During the Senate plenary debate Tuesday night, De Lima noted how the proposed budget of the OP has dramatically ballooned to P20.03 billion which is around P17 billion more than its existing budget of only P2.87 billion for 2016.

“Why must the President spend more than ₱2 billion for confidential and intelligence expenses when there are agencies which specialize in intelligence operations?,” she asked.

Under the proposed 2017 national budget, the President’s confidential and intelligence funds are given an allocation of ₱1 billion – or 400 percent times bigger than the current ₱250 million.

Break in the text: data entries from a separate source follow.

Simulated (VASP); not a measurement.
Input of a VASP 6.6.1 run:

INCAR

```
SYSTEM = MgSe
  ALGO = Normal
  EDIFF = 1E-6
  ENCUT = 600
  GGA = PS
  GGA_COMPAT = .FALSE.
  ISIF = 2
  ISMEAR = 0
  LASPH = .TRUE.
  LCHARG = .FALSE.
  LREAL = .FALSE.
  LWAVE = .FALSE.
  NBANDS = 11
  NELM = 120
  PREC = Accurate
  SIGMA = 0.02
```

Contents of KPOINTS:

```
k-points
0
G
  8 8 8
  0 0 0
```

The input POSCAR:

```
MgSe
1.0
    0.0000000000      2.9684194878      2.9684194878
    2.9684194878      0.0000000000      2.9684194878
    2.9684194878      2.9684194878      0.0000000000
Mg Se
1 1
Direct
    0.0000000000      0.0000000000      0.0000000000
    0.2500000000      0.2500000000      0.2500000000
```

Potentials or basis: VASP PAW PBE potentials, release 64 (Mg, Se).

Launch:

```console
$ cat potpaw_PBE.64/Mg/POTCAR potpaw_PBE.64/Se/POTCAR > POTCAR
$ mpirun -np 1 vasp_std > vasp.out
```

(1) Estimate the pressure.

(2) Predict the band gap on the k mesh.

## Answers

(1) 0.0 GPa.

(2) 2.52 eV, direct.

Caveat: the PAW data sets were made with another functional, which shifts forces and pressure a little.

Confidential funds are for surveillance activities in civilian government agencies to support its mandate, while intelligence expenses are for intelligence information gathering of the military, police, and intel agents on matters of national security.

The former justice secretary explained that there are various government agencies which are directly responsible or mandated for the intelligence gathering.

These agencies are the National Bureau of Investigation (NBI) Intelligence Service, Philippine National Police Intelligence Group, Philippine Drug Enforcement Agency (PDEA) Intelligence Service, Intelligence Service of the Armed Forces of the Philippines, and the National Intelligence Coordinating Agency.

De Lima pointed out that a bloated allocation of confidential and intelligence fund under the OP reveals the administration’s apparent distrust on the current intelligence operations.

“The President is the ultimate recipient of intelligence reports and not the one supposed to generate them. Why must he require considerable funds for confidential and intelligence expenses for operations that would render the intelligence operations of the said agencies useless?,” she said.

De Lima recalled that President Duterte made public the so-called “drug matrix” containing names of persons allegedly involved in drug operations inside the New Bilibid Prison. The list that includes herself and other public officials was dismissed as unreliable.

The President had later apologized to some officials he implicated, saying the list had flaws because he was negligent in counterchecking the facts. Both NBI and PDEA had denied their involvement in the preparation of the list of alleged “narco-politicians.”

These instances, De Lima continued, serve as more than proofs that the President does not demand a high standard of intelligence gathering and validation prior to taking appropriate action.

“Should we abolish the intelligence agencies since the President does not trust their operations? Or should we restrict the President’s propensity to generate and act on low quality intelligence?,” she said.

“The President should instead make use of the intelligence reports of our agencies instead of generating them himself,” she said.